At common law, the Crown can "do no wrong" and thus cannot be held liable, vicariously or otherwise, for wrongful acts committed by its agents or employees. The Crown Proceedings Act, first passed into law on August 1, 1974, changed the common law and made it possible for the Crown to be held liable as if it were an ordinary person. Until the last couple weeks, however, it remained an open question how far back such liability might extend.

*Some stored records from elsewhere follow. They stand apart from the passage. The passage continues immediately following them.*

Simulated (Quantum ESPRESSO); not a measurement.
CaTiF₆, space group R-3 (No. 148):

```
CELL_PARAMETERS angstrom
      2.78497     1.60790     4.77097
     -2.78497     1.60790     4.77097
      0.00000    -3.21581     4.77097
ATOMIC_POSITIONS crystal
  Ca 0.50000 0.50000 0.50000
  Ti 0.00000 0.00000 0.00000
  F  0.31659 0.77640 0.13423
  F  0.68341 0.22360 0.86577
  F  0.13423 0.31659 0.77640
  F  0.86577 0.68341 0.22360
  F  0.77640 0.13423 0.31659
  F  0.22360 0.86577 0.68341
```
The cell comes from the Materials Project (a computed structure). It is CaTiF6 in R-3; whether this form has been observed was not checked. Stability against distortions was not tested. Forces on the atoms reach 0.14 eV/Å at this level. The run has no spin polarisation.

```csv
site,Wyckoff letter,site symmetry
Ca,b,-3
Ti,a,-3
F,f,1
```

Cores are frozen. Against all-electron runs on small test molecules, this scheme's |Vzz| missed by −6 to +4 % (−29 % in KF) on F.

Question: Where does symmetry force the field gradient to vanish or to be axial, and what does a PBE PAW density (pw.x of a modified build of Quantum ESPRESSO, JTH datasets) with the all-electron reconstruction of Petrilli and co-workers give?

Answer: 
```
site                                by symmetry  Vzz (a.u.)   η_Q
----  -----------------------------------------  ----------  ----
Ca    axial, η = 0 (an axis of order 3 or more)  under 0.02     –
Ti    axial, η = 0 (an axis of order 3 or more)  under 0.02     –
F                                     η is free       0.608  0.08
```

The plaintiffs in Arishenkoff v. British Columbia were Doukhobor children who had been forcibly removed from their homes and sent to live in residential schools. At these schools, the children allegedly suffered both physical and sexual abuse at the hands of school employees. The acts of abuse were said to have occurred between 1953 and 1959.

A previous decision of the BC Court of Appeal in this same case determined that the lawsuits by the plaintiffs who alleged only physical abuse, as opposed to sexual abuse, were barred by the 30 year ultimate limitation period set out in BC's Limitations Act. However, the Court also ruled that the ultimate limitation did not apply to the claims of sexual abuse and those claims could therefore proceed.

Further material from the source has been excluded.